Re: Changed SRF in targetlist handling

From: Tom Lane <tgl(at)sss(dot)pgh(dot)pa(dot)us>
To: Merlin Moncure <mmoncure(at)gmail(dot)com>
Cc: David Fetter <david(at)fetter(dot)org>, Andres Freund <andres(at)anarazel(dot)de>, PostgreSQL-development <pgsql-hackers(at)postgresql(dot)org>
Subject: Re: Changed SRF in targetlist handling
Date: 2016-05-23 20:15:13
Message-ID: 21076.1464034513@sss.pgh.pa.us
Views: Raw Message | Whole Thread | Download mbox | Resend email
Thread:
Lists: pgsql-hackers

Merlin Moncure <mmoncure(at)gmail(dot)com> writes:
> On Mon, May 23, 2016 at 2:13 PM, David Fetter <david(at)fetter(dot)org> wrote:
>> On Mon, May 23, 2016 at 01:28:11PM -0500, Merlin Moncure wrote:
>>> +1 on removing LCM.

>> As a green field project, that would make total sense. As a thing
>> decades in, it's not clear to me that that would break less stuff or
>> break it worse than simply disallowing SRFs in the target list, which
>> has been rejected on bugward-compatibility grounds. I suspect it
>> would be even worse because disallowing SRFs in target lists would at
>> least be obvious and localized when it broke code.

> If I'm reading this correctly, it sounds to me like you are making the
> case that removing target list SRF completely would somehow cause less
> breakage than say, rewriting it to a LATERAL based implementation for
> example. With more than a little forbearance, let's just say I don't
> agree.

We should consider single and multiple SRFs in a targetlist as distinct
use-cases; only the latter has got weird properties.

There are several things we could potentially do with multiple SRFs in
the same targetlist. In increasing order of backwards compatibility and
effort required:

1. Throw error if there's more than one SRF.

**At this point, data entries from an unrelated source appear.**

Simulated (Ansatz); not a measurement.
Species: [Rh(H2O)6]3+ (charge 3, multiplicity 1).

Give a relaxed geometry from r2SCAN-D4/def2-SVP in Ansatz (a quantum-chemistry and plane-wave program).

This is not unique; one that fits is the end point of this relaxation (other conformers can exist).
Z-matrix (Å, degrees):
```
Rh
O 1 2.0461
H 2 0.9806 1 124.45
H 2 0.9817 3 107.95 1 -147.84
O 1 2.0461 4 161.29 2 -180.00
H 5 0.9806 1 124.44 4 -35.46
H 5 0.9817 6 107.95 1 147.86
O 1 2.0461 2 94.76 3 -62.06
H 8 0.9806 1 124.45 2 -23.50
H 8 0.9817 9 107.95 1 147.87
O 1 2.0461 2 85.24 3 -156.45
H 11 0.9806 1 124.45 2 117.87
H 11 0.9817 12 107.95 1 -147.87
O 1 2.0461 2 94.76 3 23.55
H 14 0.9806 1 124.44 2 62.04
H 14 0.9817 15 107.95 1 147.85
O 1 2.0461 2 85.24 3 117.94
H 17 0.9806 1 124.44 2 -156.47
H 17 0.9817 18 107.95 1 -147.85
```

2. Rewrite into LATERAL ROWS FROM (srf1(), srf2(), ...). This would
have the same behavior as before if the SRFs all return the same number
of rows, and otherwise would behave differently.

3. Rewrite into some other construct that still ends up as a FunctionScan
RTE node, but has the old LCM behavior if the SRFs produce different
numbers of rows. (Perhaps we would not need to expose this construct
as something directly SQL-visible.)

It's certainly arguable that the common use-cases for SRF-in-tlist
don't have more than one SRF per tlist, and thus that implementing #1
would be an appropriate amount of effort. It's worth noting also that
the LCM behavior has been repeatedly reported as a bug, and therefore
that if we do #3 we'll be expending very substantial effort to be
literally bug-compatible with ancient behavior that no one in the
current development group thinks is well-designed. As far as #2 goes,
it would have the advantage that code depending on the same-number-of-
rows case would continue to work as before. David has a point that it
would silently break application code that's actually depending on the
LCM behavior, but how much of that is there likely to be, really?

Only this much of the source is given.